Monday, May 10, 2010

Last chance



My students received their last batch of pen pal letters today.

"This is your last chance," I told them. "Think hard about what you want to write."

My students were surprised that we would not continue writing letters next year. I broke the news that I was only teaching at their school for this year. After that, there would be a different foreign teacher.

"No!" they cried. "Too soon!"

One of my students wrote to her pen pal, "Tell you bad news. My oral English teacher Jolie will leave. So we also keep in touch by ourselves. When I heard that, I'm very sad."

I was touched, and it occurred to me that these last few weeks would be my last chance too. I must make the most of the remaining classes with my students.

It's strange. The first few months of coming to the school seemed to drag on interminably, but the last few have rushed by me. I've barely been able to stop and really absorb that this experience will almost be over.

Lately, I've pondered one question: Have I done enough? My self-evaluation depends on the day. On bad days, I am reminded of some students who still can barely read a simple sentence or say a greeting to me. I wonder if I have made any difference.

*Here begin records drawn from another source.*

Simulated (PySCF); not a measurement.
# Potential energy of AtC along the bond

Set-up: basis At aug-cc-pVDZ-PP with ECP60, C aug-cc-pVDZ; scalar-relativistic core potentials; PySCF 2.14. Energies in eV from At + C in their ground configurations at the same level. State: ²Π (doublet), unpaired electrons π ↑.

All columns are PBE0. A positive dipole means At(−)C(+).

On most days I know I have had some impact, even if the results of my teaching are not so tangible as a grade. At the same time that there are students who seem to be stagnant in their English learning, I see others bloom. I notice them take the initiative to speak to me in English, whereas last semester they hung back or only used Chinese. And instead of pausing every few words when reading sentences, they push ahead. I notice less fear.

I've learned in my own life that the biggest obstacle to anything is your own self. Lack of confidence can be crippling, and I don't want that to be the reason my students don't succeed. I have my one year to show them it's possible they speak English, and then it's in the hands of the next volunteer.